The code becomes trickier, since we need to use getattr, load the backends dynamically, but ideally keeping the attributes f ibis introspectable, including backends

not so concerned about this we already have the code

The ibis namespace is already huge, mixing special attributes for backends makes things more complex

not so concerned about this

When a backend is misspelled or inexistent, the error message is not very intuitive, since we can't know if the user was trying to call a backend, or a regular attribute

THIS is the reason to do something.

so another possibility is to do

ibis.connect(engine='imapala').config() where the connect is generic and dispatches to a config function (or better name) in each backend to get specific arguments.

matthewmturner commented 3 years ago

@datapythonista any thoughts on the above? conceptually makes sense to me - in particular to not have kwargs.

I can take a stab if youre both in agreement on the proposal from @jreback .

As it relates to the naming the method after connect an alternative to config could be params

datapythonista commented 3 years ago

ibis.connect(engine='imapala').config() where the connect is generic and dispatches to a config function (or better name) in each backend to get specific arguments.

I personally find this syntax as complicated and counter-intuitive as the existing one. ibis.connect(engine='impala') won't be connecting, but returning a class or a module, similar as we are doing now with ibis.impala. I think it does help fix the ambiguity of thinking that ibis.impala is a module itself, but I find it unnecessarily cumbersome compared to ibis.connect('impala://user@impala/ibis_testing').

If you prefer the two calls approach, I think we should go with SQLAlchemy way:

engine = ibis.create_engine('impala://user@impala/ibis_testing')
connection = engine.connect()

Or a variant, moving the parameters to connect, if you want to avoid the connection string:

engine = ibis.create_engine('impala')
connection = engine.connect(host='impala', user='me')

Feels like it's more verbose than needed and a bit cumbersome, but at least all objects are conceptually clear. The second option of moving the parameters to connect will be confusing for SQLAlchemy users, and while introspection will work, the documentation will still be split by backend.

So, my preference would be simply:

ibis.connect('impala://user@impala/ibis_testing')

But fine with the two previous approaches too, if you a good reason for a two call approach.

tswast commented 3 years ago

I could see this being a problem for the "credentials" argument to the BigQuery backend, but I imagine most people are using default credentials.

For custom authentication, we could potentially pass in URL-encoded JSON as a URL parameter in the connection string. Or perhaps string arguments for common authentication mechanisms like a path to service account key.

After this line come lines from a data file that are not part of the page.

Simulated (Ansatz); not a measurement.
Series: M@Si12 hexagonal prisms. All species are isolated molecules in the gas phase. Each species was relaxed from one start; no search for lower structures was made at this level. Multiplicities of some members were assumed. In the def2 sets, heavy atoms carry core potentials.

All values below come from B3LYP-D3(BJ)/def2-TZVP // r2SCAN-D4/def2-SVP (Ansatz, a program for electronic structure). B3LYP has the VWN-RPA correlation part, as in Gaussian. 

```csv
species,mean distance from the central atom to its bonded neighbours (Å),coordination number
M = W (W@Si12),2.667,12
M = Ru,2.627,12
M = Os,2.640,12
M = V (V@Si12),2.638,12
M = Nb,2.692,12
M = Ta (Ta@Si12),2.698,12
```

datapythonista commented 3 years ago

Thanks for the heads up @tswast, that's useful to know. I'm not so familiar with BigQuery, would something like this make sense?

ibis.connect('bigquery://project-id', credentials='credentials.json')

Or maybe credentials being a file descriptor, or the json string, or whatever.

Having **kwargs in connect specific to each backend is something that I think we surely need to have. So, providing the credentials doesn't seem an issue to me even if they can't be easily added to the connection string.

What would be required, would be to have a connection string. I think you need to provide a project id, so I guess that the one in the connection string in the example could make sense. But what would feel a bit strange I think (not a technical problem, but a counter-intuitive API) would be if the project id or whatever is also in **kwargs, since the syntax then would need to be ibis.connect('bigquery://', project_id='whatever', ...).

tswast commented 3 years ago

Yes, bigquery://project-id makes sense to me. Honestly, I'd probably end up doing some refactoring to maybe share some connection string logic with the SQLAlchemy connector https://github.com/mxmzdlv/pybigquery#connection-string-parameters

    'bigquery://some-project/some-dataset' '?'
    'credentials_path=/some/path/to.json' '&'
    'location=some-location' '&'
    'arraysize=1000' '&'
    'clustering_fields=a,b,c' '&'
    'create_disposition=CREATE_IF_NEEDED' '&'
    'destination=different-project.different-dataset.table' '&'
    'destination_encryption_configuration=some-configuration' '&'
    'dry_run=true' '&'
    'labels=a:b,c:d' '&'
    'maximum_bytes_billed=1000' '&'
    'priority=INTERACTIVE' '&'
    'schema_update_options=ALLOW_FIELD_ADDITION,ALLOW_FIELD_RELAXATION' '&'
    'use_query_cache=true' '&'
    'write_disposition=WRITE_APPEND'
datapythonista commented 3 years ago

That sounds great. And standardizing with SQLAlchemy sounds like a great idea.

datapythonista commented 3 years ago

Next are the parameters of the connect method of each backend, to have them handy to see if it makes sense to use connection strings, or what a better API could be.

Connection string (host, user, database...)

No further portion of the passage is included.